The lists are compiled by spidering the Web using the real-time raters to automatically categorise as much as possible and then using human categorisation to verify and categorise what’s left. It is a constantly evolving database and generally on a daily basis between 50,000 and 100,000 Web sites are added, removed and updated.

Ultimately it is the administrator that decides what should be filtered. We have designed our product to be as flexible as possible and it can enforce an extremely strict filtering policy or an extremely passive one. Some customers just want to report on activity and not block anything, whilst others want fine grained control specifying different access levels for different groups of users. We have some cool features such as Advisory Mode – whereby a user can override a block if they deem it suitable for their work remit, with full logging of course. Another feature is Time Quota, where the administrator can set up a floating time period in which users can visit non-work related sites (Shopping, Travel, etc) – once the time is used up the sites are blocked until the next day. It is all geared up to support the wishes of the company’s management team and policy on Web use.

What’s the core difference in deploying a software content filtering solution versus an appliance-based solution?
The core difference is that you are supplying your own hardware and therefore you have to run through the installation process yourself. If you buy an appliance it is pre-installed and ready to plug in and go. We offer all options to give the customer choice. A lot of them already have a policy to buy HP or IBM servers and an SLA which they trust, so if they can just install the software themselves it is a preferred option.

How do your products compare to a free solution like OpenDNS?
I suppose it is the same old adage that you get what you pay for. OpenDNS is not a very secure or necessarily accurate solution. It works on matching domain names using the DNS system. It is fine if you just want to block sites but I think companies demand more these days – it is not just about blocking it’s now about managing Web access. All the things we talked about in the first question.

With a myriad of vendors offering Web filtering solutions, what do you see as your strengths in the market? How are you building on these advantages?
You’re right, there are a lot of competitors out there. Our strengths come in the flexibility of the product, the service we can offer and the affordability – especially with the software only option. We are also one of the first vendors to release a VMware Certified Virtual Appliance for Web filtering & content management. This is proving extremely popular as more businesses are moving towards a virtualisation policy to reduce cost, save energy and to simplify server management.

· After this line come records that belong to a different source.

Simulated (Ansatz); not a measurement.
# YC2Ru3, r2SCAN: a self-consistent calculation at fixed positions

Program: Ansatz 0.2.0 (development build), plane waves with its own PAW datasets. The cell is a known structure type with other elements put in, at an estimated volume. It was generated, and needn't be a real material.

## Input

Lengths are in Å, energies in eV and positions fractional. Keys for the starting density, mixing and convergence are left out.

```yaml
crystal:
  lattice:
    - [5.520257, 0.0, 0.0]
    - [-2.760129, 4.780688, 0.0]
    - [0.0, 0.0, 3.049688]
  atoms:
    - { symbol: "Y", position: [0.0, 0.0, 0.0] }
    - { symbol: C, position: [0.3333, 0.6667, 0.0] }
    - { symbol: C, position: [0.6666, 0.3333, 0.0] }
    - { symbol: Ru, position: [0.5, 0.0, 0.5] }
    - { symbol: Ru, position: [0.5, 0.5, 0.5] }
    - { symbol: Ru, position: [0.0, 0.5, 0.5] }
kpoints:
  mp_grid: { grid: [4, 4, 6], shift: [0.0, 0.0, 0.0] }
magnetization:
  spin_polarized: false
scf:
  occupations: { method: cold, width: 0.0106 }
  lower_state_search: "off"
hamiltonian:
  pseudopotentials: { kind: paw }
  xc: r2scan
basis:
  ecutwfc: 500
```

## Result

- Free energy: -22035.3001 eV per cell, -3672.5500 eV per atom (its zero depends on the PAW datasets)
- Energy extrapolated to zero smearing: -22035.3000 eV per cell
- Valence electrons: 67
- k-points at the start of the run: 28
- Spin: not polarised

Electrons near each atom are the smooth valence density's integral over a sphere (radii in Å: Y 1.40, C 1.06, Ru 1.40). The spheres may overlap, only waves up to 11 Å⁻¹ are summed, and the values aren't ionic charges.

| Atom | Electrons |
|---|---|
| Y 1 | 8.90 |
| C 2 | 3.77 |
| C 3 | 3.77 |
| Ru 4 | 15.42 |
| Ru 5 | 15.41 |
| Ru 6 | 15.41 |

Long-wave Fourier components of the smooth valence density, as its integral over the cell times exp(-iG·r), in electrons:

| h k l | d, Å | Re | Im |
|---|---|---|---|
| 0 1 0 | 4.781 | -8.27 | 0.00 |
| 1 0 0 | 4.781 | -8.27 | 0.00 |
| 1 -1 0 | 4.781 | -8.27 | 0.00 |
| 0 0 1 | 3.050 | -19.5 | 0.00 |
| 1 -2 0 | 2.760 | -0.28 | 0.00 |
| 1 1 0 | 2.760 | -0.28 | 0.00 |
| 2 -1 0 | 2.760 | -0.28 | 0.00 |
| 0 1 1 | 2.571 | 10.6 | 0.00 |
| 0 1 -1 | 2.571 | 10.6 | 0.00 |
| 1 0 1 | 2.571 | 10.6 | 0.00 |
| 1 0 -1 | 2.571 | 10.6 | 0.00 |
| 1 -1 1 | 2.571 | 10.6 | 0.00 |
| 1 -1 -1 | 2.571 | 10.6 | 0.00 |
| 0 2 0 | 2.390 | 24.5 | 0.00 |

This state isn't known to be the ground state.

We are trying to get the message out that companies need to regain control of the Web. It has tremendous advantages and simply blocking web sites is no longer the way to go. Employees can be more productive when they have access to the Web and they can use new Web 2.0 and social networking tools as part of their work. So why block them? With our software you can create a balance that doesn’t hinder the employee but at the same time satisifes HR and management concerns about Web usage.